After many years, a lifelong dream was fulfilled last weekend on the Trinity River in Northern California.
As a kid, I took float trips with my uncle Jim in the mountain rivers of West Virginia. We would spend all day floating for smallmouth bass. Maybe it only happened a few times, but the memories were among my best as a child. As soon as I got my driver’s license, West Virginia reemerged as a go-to for escaping to a place that in many ways seemed like “almost heaven.”
In those years, I concluded that a raft or boat that would allow float trips and such escape would be a life goal. In July I purchased an NRS raft and frame, and a few weeks ago, the trailer was finally ready. The only thing left was some instruction.
Justin Miller (of Kamchatka Steelhead Project fame) generously offered to show me the ropes, and last weekend, we floated and camped on the Trinity River for two days. I am still in awe of the fact that this dream has finally come into fruition.
In between rowing sessions, Justin and I swung for steelhead, and in one remarkable moment, I rowed up to a 300-or-so-pound black bear hanging out on a rock along the river. (Over my left shoulder in the picture above.)

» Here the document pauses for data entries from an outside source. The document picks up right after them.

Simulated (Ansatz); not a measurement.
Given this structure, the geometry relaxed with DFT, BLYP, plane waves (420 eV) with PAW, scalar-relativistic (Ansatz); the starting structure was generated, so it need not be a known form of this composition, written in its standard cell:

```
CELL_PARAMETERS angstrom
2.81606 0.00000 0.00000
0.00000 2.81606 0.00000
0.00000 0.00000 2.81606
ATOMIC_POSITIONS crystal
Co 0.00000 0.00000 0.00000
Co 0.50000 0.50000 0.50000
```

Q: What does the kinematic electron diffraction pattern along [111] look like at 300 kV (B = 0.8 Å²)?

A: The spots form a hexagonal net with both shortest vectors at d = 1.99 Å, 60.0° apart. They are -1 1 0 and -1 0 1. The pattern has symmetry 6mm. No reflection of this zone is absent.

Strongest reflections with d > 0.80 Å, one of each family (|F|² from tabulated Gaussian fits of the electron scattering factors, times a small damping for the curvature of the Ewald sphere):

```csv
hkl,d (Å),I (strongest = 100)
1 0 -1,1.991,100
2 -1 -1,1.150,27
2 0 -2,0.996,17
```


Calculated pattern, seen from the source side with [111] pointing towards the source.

Getting a raft is a game changer. Having lived in Colorado for nine years and now living in California, I’ve learned the hard way that access to rivers is a challenge in the Western United States. Colorado was tough. Accessible sections of rivers were often crowded. Uncrowded rivers were still difficult to navigate because of private land restrictions. Now everything is different. And while some states have restrictions for access that are still problematic, this raft will allow me to explore places I’d only dreamed of. It’s go time!